Have been reading this thread with interest and would like to disagree a bit with the blanket condemnation of young people. I don’t think we should make overly broad generalizations about this. I teach at a four year state university. Most of my students are from working class (American term “middle class”) families, and are from a broad range of ethnic backgrounds and are ages 17- 20. I’ve been an advisor to campus sororities, fraternities and clubs. I’m 60.
I observe students complementing each other on clothing, scent, jewelry, hair styles, and new piercings or tattoos, and they frequently do the same for professors, including those of us who are, from their perspective – quite “old”. This includes students who consider themselves to be straight as well as students from the campus LBQT community. The words used and method of delivering these compliments differs greatly from my generation’s use of language – I constantly have to update my collection of youth vernacular. My choices of jewelry or scent have been deemed “Phat” or “hot” (a few years ago the term was “dope” and prior to that was “baaaad”). Others simply state “you smell nice” or “I like those earrings”.

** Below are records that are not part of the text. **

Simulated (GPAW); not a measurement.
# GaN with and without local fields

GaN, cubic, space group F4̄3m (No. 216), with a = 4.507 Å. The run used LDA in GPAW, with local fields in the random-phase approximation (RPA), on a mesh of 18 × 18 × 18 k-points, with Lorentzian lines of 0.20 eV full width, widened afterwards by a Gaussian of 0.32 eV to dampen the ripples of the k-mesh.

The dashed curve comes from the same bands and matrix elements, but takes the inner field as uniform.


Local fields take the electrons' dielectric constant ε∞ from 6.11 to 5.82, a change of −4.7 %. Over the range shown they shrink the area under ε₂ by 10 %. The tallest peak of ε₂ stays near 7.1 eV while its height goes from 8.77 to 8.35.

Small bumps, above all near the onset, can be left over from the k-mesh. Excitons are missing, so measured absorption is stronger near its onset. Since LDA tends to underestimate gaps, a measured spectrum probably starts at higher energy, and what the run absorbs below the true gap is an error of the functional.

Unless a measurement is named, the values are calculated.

These compliments are offered to professors perhaps to enhance a grade – but more often simply because they are open and enthusiastic about their latest discoveries or observations and are curious about trying out new things. One of the most popular websites for the college age here in the US is “Rate Your Professor”, where students not only dissect their teachers teaching skills and styles but also their appearance, and fashion sense.
My young male students, many of whom are “straight” are morphing into adults and are quite conscious of styles and trends and do spend time comparing notes with each other. Perhaps they don’t say to each other “Man I love your perfume” and discuss top notes, but they do say to each other “where’d you get that cool stuff?” They are far more media savvy than I was at their age – and very style conscious – even if the styles, scents and celebs – Fubu, Hilfiger, Sean Jean, Tyra Banks, Beyonce, Brittany and JLo are foreign to me.
I have to catch myself when I start criticizing the young. I knew I was getting “old” when I caught myself complaining about young people’s music – and then - much to my chagrin realized I sounded exactly like my mom did when she condemned my love of rock and roll as “loud, unmelodic noise”. Some of the reviews on basenotes, and MUA constantly refer to “old lady” smells often paired with the word “musty” and I cringe when a particularly beloved scent of mine is brushed off this way with such negative attitudes toward my age group and my beloved perfumes. On the other hand – there are many young people here on basenotes who seem to be happily exploring the wonderful world of scent and discovering and experimenting with classics. Turn about is fair play. How often do you compliment young people?